A key part of drilling and tapping new oil wells is the use of specialized cements to line the borehole and prevent collapse and leakage of the hole. To keep these cements from hardening too quickly before they penetrate to the deepest levels of the well, they are mixed with chemicals called retarders that slow down the setting process.
It's been hard to study the way these retarders work, however, because the process happens at extreme pressures and temperatures that are hard to reproduce at the surface.
Now, researchers at MIT and elsewhere have developed new techniques for observing the setting process in microscopic detail, an advance that they say could lead to the development of new formulations specifically designed for the conditions of a given well location. This could go a long way toward addressing the problems of methane leakage and well collapse that can occur with today's formulations.
Their findings appear in the journal Cement and Concrete Research, in a paper by MIT Professor Oral Buyukozturk, MIT research scientist Kunal Kupwade-Patil, and eight others at the Aramco Research Center in Texas and at Oak Ridge National Laboratory (ORNL) in Tennessee.
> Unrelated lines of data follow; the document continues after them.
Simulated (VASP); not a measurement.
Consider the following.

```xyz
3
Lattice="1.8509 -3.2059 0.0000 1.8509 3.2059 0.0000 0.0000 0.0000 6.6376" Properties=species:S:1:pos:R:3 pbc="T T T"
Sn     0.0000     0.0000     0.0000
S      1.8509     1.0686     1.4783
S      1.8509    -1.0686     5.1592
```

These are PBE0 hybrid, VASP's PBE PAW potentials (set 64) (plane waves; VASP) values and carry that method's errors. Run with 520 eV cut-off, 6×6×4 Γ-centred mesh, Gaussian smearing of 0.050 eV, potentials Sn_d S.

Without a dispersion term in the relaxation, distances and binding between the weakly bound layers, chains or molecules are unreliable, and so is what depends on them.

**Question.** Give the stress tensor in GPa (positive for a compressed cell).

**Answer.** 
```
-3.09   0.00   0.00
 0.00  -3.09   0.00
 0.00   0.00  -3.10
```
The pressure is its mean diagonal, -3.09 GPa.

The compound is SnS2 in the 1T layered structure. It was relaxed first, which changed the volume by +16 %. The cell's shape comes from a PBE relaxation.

"There are hundreds of different mixtures" of cement currently in use, says Buyukozturk, who is the George Macomber Professor of Civil and Environmental Engineering at MIT. The new methods developed by this team for observing how these different formulations behave during the setting process "open a new environment for research and innovation" in developing these specialized cements, he says.
The cement used to seal the lining of oil wells often has to set hundreds or even thousands of meters below the surface, under extreme conditions and in the presence of various corrosive chemicals. Studies of retarders have typically been done by removing samples of the cured cement from a well for testing in the lab, but such tests do not reveal the details of the sequence of chemical changes taking place during the curing process.
The new method uses a unique detector setup at Oak Ridge National Laboratory called the Nanoscale Ordered Materials Diffractometer, or NOMAD, which is used to carry out a process called Neutron Pair Distribution Function analysis, or PDF. This technique can examine in situ the distribution of pairs of atoms in the material that mimic realistic conditions that are encountered in a real oil well at depth.
"NOMAD is perfectly suited to study complex structural problems such as understanding hydration in concrete, because of its high flux and the sensitivity of neutrons to light elements such as hydrogen," says Thomas Proffen of ORNL, a co-author of the paper.
The experiments revealed that the primary mechanism at work in widely used retarder materials is the depletion of calcium ions, a key component in the hardening process, within the setting cement. With fewer calcium ions present, the solidifying process is dramatically slowed down. This knowledge should help experimenters to identify different chemical additives that can produce this same effect.
When oil wells are drilled, the next step is to insert a steel casing to protect the integrity of the borehole, preventing loose material from collapsing into the well and causing blockages. These casings also prevent the oil and gas, which is under high pressure, from escaping out into the surrounding rock and soil and migrating to the surface, where leakage of methane can play a significant role in contributing to climate change. But there is always a space, which ranges up to a few inches, between the casing and the borehole. This space must be fully filled with cement slurry to prevent leakage and protect the steel lining from exposure to water and corrosive chemicals that could cause it to fail.
Methane is a much stronger greenhouse gas than carbon dioxide, so limiting its escape is a crucial step toward limiting the contribution of oil and gas wells to global warming.
"The methane, water, and all sorts of different chemicals down there [in the well] create a corrosion problem," Buyukozturk says. "Also, the well bore circumferential area is next to parts of the Earth's crust that have instabilities, so material could tumble into the hole and damage the casing." The way to prevent these instabilities is to pump cement through the casing into the area between the well bore and the casing, which provides "zonal isolation." The cement then provides a hydraulic seal to keep any water and other fluids away from the casing.
But the high temperatures and pressures found at depth present an environment that is "the worst thing you can do to a material," he says, so it is crucial to understand just how the material and its chemical properties are affected by these harsh surroundings as they do their job of sealing the well.
This new method of studying the setting process provides a way "to precisely understand this process, so we can engineer the next generation of retardants," says Kupwade-Patil, lead author of this paper. "These retardants are very important," not only for protecting the environment but also for preventing serious economic losses from a damaged or leaking well. "Loss of the seal is serious, so you can't afford to make a mistake" in the cement sealing process, he says.
"After obtaining my Ph.D., about 30 years ago, my first job was to improve the quality of oil-well cementing," says Paulo Monteiro, the Roy W. Carlson Distinguished Professor of Civil and Environmental Engineering at the University of California at Berkeley, who was not involved in this work. "At that time there were limited sophisticated characterization techniques, so it is a real pleasure to see X-ray and neutron total scattering methods being applied to study the hydration of oil-well cements in the presence of chemical admixtures." He adds that these new methods have "the potential to guide the development of tailor-made admixtures that can significantly improve the performance of oil-well cementing."